Losing My Dream Gig

A happy accident.

Photo: Tekke/Flickr

I’m the Goldilocks of jobs. Except, where Goldilocks notes the negative, I note the positive. Life happens too quickly to be unhappy, so I choose to see beauty. My ideal present-tense job is always changing, depending on my previous one. Post-graduation, I found something full-time that paid way more than proofreading. Then, I found something in my field. Then, I found something part-time that allowed me time to write. And then, I found myself jobless.

Before, I contemplated a forehead tattoo, something highly visible, to pressure me to live a creative life every minute of every day. Now, thanks to our ink-friendly world, I hold myself accountable for striking the balance between making enough money to live and making enough work to appease my soul. A writer, I consider work the thing I do for money. Since graduating with an MFA in fiction, I’ve been a proofreader, adjunct instructor, administrative assistant, technical writer, editorial intern, senior editor, academic writer, data entry clerk, and receptionist — all while writing and reading in moonlight.

I need money for student loans, credit card payments, and life in general, so I thank the stars for my luck and grit to work full-time, write nights, smash a salad down my throat and wash my hair sometimes. These tasks leave me scanty time to myself. A brand-new nail polish (from February!) chants my name, but I bypass it — happily — to read The Argonauts, flipping the pages with my haggard fingers, or to write, ignoring the hangnail paining me every F key.

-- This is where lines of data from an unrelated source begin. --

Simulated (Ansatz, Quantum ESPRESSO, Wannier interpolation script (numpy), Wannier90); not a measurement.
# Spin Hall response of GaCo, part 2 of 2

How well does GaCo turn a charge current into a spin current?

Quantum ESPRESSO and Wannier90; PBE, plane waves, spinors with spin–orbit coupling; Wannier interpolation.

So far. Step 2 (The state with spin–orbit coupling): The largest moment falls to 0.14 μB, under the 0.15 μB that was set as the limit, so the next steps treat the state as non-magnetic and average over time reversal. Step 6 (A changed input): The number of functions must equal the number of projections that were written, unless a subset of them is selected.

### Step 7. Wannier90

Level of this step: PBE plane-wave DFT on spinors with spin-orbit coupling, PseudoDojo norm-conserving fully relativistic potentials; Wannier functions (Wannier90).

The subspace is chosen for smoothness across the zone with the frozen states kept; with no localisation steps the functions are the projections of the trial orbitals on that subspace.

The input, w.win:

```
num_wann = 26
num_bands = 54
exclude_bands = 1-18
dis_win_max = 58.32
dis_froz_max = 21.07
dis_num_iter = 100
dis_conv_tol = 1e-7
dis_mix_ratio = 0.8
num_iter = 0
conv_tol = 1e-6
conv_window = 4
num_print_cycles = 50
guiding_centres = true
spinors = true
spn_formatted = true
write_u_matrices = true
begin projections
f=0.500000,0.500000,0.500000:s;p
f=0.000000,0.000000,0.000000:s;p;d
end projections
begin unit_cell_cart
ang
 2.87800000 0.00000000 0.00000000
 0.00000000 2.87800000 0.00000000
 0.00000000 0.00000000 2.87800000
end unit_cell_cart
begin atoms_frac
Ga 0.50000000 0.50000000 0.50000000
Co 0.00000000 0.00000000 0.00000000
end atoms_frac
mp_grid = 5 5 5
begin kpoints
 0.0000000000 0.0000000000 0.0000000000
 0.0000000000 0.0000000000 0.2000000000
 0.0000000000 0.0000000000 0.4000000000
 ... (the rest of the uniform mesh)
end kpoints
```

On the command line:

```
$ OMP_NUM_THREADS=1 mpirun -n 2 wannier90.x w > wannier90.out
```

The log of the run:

Once upon an unemployed time, I heard the word no a lot. A friend and I discussed all the reasons we couldn’t attend a wedding cross-country. Upon learning I needed money, she gave me a lead on a freelance gig and maybe even whispered my name. It was THE dream job — a telecommuting position, creating study guides for classic literature — perfect for a mobile bibliophile. It paid well, enough to live on and save. For her “in” and generosity, I’m grateful, and I have noted my privilege.

Finally, a yes. Ecstatic, I accepted, despite a previously planned and paid-for multi-state trip to visit friends with my fiancé. I didn’t want to disappoint my person or my people, so I worked in every nook and pocket. If a fifteen-minute window arose, I opened the book and uncapped the highlighter and pen I kept in my purse. I lugged my laptop and style guide in a tote bag. An utter newbie, I overwrote a section by 6,000 words.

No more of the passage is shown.